JOHANNESBURG - Councillors in a South African town were yesterday trying desperately to avert a frantic new gold rush after a newspaper reported that a famous treasure - allegedly buried in the area during the Anglo-Boer war - had been discovered by farm labourers.
Officials in Ermelo, in the eastern province of Mpumalanga, last week admitted for the first time that they were keeping secret the location of the "Kruger millions", allegedly found by a Zulu family in the 1960s.
Ever since the discovery, the family had allegedly dug up and sold coins from the treasure piecemeal.
The report in The Citizen newspaper last Friday was the latest hint that Paul Kruger's legendary treasure may have existed and may actually still be partly intact.
In the 1880s, Afrikaner leader Paul Kruger issued orders that if the British threatened the capital, Pretoria, the entire national treasury - made up of coins and gold bullion - should be put on wagons and hidden in the countryside.
The Anglo-Boer War of 1899-1902 saw Britain occupy Pretoria in June 1900. Kruger fled into exile in Switzerland, where he died. In the following two years an estimated 30,000 Boers and their black servants died in British concentration camps.
Amid the collapse of Kruger's republic, most of his faithful generals and aides died. The location of the republic's treasury remained a mystery.
Athol Stark, an Ermelo councillor, said: "Last month we found a statue of Paul Kruger so we looked into our local history." According to South African reports, a Zulu family of farm labourers which has lived in the Ermelo area for more than 100 years has dug up some 4,000 gold coins known as Kruger pounds and may have sold up to 400 of them for their scrap value since the 1960s.

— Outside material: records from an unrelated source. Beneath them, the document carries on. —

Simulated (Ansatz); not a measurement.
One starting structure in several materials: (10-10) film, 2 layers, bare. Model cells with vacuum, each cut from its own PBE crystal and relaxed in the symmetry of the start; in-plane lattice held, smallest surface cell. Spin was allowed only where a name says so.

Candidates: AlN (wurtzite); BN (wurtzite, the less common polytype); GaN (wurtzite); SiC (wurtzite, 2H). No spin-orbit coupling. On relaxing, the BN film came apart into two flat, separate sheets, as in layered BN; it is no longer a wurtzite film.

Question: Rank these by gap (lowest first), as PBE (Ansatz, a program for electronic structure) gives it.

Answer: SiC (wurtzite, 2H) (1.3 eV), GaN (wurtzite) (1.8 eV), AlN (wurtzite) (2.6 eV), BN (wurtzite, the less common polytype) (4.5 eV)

However, it is likely that the one-ounce gold coins have a historical value which would hike their price were they to come on to the world market. Analysis of the coins apparently shows they were minted in 1889. It is understood that the family contacted Mr Stark in 1999.
He said: "As far as we can determine, the treasury funds from Pretoria were divided into three batches, one of which came through Ermelo." He said the commando protecting the wagons came under British attack. The wagons were buried and those who knew their location were killed by the British.